The MTA’s past Penn Station proposals carried a $7 billion estimated price tag.
“The amount is not determined. I want to see what the ideas are and then we’ll talk about the money,” Byford said.
The ideas will come as Byford kicks off the process Thursday of selecting a master developer, officials said. The developer is expected to be selected by the end of May 2026, with preliminary design to follow.
Byford said the competition for plans will not specify whether to move Madison Square Garden or keep it in place on top of the station – two potential outcomes from past proposals.
“It will be an open and fair competition with no preconceived notions of the outcome, but it will be conducted to a very aggressive timeline in order to hit that spade in the ground date of the end of 2027,” he said.
“Everyone likes to talk about the design of the new station, and that’s the fun part. But the transformation of Penn Station must be much more than bricks and mortar. It must be about making the station operationally sound safe, clean and easy to navigate. And I want, in the future, this station to ooze excellence in every form.”
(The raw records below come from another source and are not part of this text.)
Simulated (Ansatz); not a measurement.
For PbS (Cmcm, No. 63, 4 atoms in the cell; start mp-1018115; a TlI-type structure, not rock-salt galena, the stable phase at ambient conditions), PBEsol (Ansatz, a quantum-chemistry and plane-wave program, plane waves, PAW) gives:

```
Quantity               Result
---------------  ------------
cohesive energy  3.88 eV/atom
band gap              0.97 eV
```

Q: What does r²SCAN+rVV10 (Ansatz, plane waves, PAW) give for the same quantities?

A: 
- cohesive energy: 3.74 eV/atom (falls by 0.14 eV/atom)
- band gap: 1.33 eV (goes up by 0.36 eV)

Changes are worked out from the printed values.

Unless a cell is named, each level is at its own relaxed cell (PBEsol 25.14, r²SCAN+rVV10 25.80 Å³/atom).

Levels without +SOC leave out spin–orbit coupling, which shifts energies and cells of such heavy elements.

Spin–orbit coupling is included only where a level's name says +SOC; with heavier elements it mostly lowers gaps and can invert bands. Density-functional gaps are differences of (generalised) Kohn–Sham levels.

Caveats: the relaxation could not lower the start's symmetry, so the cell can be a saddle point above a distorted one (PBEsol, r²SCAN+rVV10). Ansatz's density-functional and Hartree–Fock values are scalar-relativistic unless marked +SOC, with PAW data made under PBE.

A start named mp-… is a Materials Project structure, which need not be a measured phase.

Gov. Kathy Hochul, who withdrew $1.3 billion in state funding for the project after Trump took it over, contended the project moving came after talks she had with the president.
“With Secretary Duffy now advancing this project and requesting design proposals, New Yorkers are one step closer to a station worthy of this great city,” she said in a statement.
Duffy cheekily hinted the station may take the name of a one-time New York developer.
“I imagine you’re asking, ‘Is this going to be Trump Station?’” he said. “I think that has a nice ring to it.
“That a conversation that could happen at some other point.”